Thursday 11:30 AM–12:10 PM in Central Park East (#6501a)

Measuring Model Fairness

J. Henry Hinnefeld

Audience level:
Novice

Description

Machine learning models are increasingly used to make decisions that affect people’s lives. With this power comes a responsibility to ensure that model predictions are fair. In this talk I’ll introduce several common model fairness metrics, discuss their tradeoffs, and finally demonstrate their use with a case study analyzing anonymized data from one of Civis Analytics’s client engagements.

Abstract

When machine learning models make decisions that affect people’s lives, how can you be sure those decisions are fair? What does it even mean for an algorithm to be ‘fair’? As machine learning becomes more prevalent in socially impactful domains like policing, lending, and education these questions take on a new urgency.

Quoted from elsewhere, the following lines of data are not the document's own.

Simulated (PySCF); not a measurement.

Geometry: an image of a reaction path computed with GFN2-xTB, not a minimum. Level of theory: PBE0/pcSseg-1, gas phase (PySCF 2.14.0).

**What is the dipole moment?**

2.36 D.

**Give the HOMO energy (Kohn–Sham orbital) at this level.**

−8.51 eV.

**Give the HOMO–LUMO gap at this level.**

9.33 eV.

In this talk I’ll introduce several common metrics which measure the fairness of model predictions. Next I’ll relate these metrics to different notions of fairness and show how the context in which a model is used determines which metrics (if any) are applicable. Finally I’ll illustrate the difficulties of applying fairness measures to real-world problems with a case study using data from one of Civis Analytics’s client engagements.

Takeaways

By the end of this talk you should be familiar with several common fairness metrics, be aware of the tradeoffs between them, and understand the subtleties of applying these metrics to real-world problems.

Intended audience

This talk is for data scientists or researchers who are training models whose decisions can affect people. It will be accessible to anyone with an understanding of binary classification problems.